In a recent interview Paul Krugman expressed concern that under NGDP targeting an increase in the trend rate of RGDP growth would force the central bank to lower the rate of inflation. I replied something to the effect that this isn’t a bug, it’s a feature. BTW, Nick Rowe did a better job of explaining why this is so.
The reverse is also true; a period of low RGDP growth would lead to above average inflation. Why is “the worst of both worlds” deserving of praise? Because the alternative would be even worse. If higher inflation accompanies a growth slowdown, then the stagnation obviously is due to a real shock, not a fall in AD. If AD had declined, you’d have lower inflation during the period of stagnation. And when the economy is hit by a real shock, workers need to accept lower real incomes. You could do that by tearing up and renegotiating all wage contracts; or you could simply accept a bit more inflation.

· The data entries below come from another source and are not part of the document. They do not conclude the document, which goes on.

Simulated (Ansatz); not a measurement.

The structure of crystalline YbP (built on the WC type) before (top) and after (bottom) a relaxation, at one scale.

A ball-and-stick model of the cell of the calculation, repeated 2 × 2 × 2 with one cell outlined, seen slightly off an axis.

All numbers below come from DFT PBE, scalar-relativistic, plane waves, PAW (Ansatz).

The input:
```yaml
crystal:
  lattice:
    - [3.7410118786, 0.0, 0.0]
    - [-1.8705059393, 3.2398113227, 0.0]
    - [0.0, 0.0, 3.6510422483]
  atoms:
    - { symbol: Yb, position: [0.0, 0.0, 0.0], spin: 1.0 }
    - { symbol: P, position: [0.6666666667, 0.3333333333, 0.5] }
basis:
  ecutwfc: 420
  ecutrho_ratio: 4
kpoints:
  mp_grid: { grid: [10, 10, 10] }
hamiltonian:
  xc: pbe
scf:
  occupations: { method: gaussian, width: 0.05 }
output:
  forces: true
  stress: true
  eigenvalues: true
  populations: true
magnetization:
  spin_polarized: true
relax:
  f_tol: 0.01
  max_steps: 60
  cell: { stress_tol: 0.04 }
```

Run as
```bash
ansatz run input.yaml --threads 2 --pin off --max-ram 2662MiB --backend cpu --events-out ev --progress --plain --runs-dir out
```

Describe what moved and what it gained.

Why does stagflation have such a bad rap? I think it’s because stagflation is often misdiagnosed. Under a NGDP growth target of 5%, stagflation is likely to be about 1% RGDP growth and 4% inflation—something like late 2007 and early 2008. Not good, but not the end of the world.
In one of yesterday’s posts I pointed out that we can’t trust any of the economic history that we learned in school–citing the 1929 stock market crash (which actually had no impact on the economy.) Another example is that “decade of stagflation;” the 1970s. The only problem with this commonly held view is that the 1970s were not a decade of stagflation; rather we saw an extraordinary surge in aggregate demand:
NGDP growth averaged: 10.4%
RGDP growth averaged: 3.2%
Growth was normal, and inflation was very high. Rapid growth in AD explains roughly 100% of the inflation during the 1970s. There was no stagflation, just inflation.
Now a purist can find a few individual years of stagflation, such as 1974. This occurred for two reasons. OPEC sharply cut oil output in late 1973, which was a severe real shock to the economy. And price controls were being phased out, meaning that part of the measured inflation of 1974 actually occurred in 1972-73, but was covered up to facilitate Richard Nixon’s re-election. (Actually that’s not quite fair—in those days many of the best and the brightest progressive economists supported wage-price controls.)
So the “stagflationary 1970s” is a big myth—almost as big a myth as the claim that the inflation of the 1960s was caused by LBJ’s refusal to pay for his guns and butter policies with higher taxes. Or the claim that the evil Republicans sharply cut the top MTR on the rich during the 1980s. Those are even bigger myths, something for future posts.